Source: Dirk Thiel, used with permission
Arguably, the last two-person of the 2nd millennium.
Source: Dirk Thiel, used with permission

A personal report at the end of this post. In mid-1999, my friend Dirk Thiel and I decided to become the last two persons of the 20th century. We had read that people were flying to New Zeeland or even Tonga to be among the first to welcome the coming millennium. In a fit of euphoria in a Munich bar, we said that we wanted to be the last people of the 20th century. This fitted our personal impression of being the last in so many aspects of life ... Looking at maps and the globe, we found the Pacific Islands of Samoa to be closest to the date line and the last spot on land where one can celebrate New Year’s Eve. We read about people, who with their boats traversed the date line to enjoy two New Year’s Eves. But we were on land. The most western tip of the island of Savaii.

Source: Marc Wittmann
Signing the last art work of the 2nd millennium one second before midnight on 31.12.1999.
Source: Marc Wittmann

Our idea was to become our turn of the millennium. In addition, as an artist, Dirk painted the last picture of the millennium on the beaches of Samoa during the last days of 1999 where we spent the nights in fales, simple beach huts. On Dec. 31, we went to the most Western tip of the island of Savaii, cape Mulinuu, where one second before midnight Dirk signed the last art work of the 2nd millennium.

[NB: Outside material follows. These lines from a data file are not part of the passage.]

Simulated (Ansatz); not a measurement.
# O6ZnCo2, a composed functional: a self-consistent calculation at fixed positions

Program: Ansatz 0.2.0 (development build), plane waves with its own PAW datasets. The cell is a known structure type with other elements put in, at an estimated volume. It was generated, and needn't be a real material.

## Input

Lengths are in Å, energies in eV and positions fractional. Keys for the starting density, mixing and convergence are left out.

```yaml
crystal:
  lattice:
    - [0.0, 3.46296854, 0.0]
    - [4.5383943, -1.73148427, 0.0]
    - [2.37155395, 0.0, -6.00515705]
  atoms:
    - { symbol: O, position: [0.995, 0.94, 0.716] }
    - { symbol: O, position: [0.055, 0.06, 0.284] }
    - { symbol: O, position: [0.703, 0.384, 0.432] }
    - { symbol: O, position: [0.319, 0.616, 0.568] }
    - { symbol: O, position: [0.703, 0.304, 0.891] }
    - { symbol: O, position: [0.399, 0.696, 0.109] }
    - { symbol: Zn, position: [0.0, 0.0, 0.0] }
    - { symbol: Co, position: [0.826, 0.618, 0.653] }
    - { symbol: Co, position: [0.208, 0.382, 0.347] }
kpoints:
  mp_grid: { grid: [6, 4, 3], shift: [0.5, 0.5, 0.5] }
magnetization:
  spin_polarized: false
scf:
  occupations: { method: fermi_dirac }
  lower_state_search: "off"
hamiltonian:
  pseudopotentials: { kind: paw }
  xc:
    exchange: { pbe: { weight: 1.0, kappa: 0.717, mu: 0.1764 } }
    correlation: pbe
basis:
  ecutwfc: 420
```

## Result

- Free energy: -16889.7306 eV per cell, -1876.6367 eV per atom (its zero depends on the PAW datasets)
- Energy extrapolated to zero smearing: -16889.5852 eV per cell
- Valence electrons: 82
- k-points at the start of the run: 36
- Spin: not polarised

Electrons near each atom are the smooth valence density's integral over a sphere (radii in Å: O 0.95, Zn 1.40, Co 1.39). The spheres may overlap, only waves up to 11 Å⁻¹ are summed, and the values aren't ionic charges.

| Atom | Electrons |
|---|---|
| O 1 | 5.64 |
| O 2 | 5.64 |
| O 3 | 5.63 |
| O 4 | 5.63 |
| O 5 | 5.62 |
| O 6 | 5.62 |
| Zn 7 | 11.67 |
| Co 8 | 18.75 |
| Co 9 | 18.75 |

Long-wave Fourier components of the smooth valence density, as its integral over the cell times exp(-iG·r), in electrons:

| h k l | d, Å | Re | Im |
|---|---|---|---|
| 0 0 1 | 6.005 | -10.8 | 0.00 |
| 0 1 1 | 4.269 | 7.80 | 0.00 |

Our life and its finitude are real. The measurement of time with clocks and calendars is to some extent a convention. Dirk Thiel, my friend from our school days and the artist of the last painting of the 2nd millennium, died last year. In 2011, Samoa changed its time frame and shifted from the western to the eastern side of the international date line. Now, Samoans can celebrate the New Year as the first people on the globe.

In memory of Dirk Thiel (1967–2022).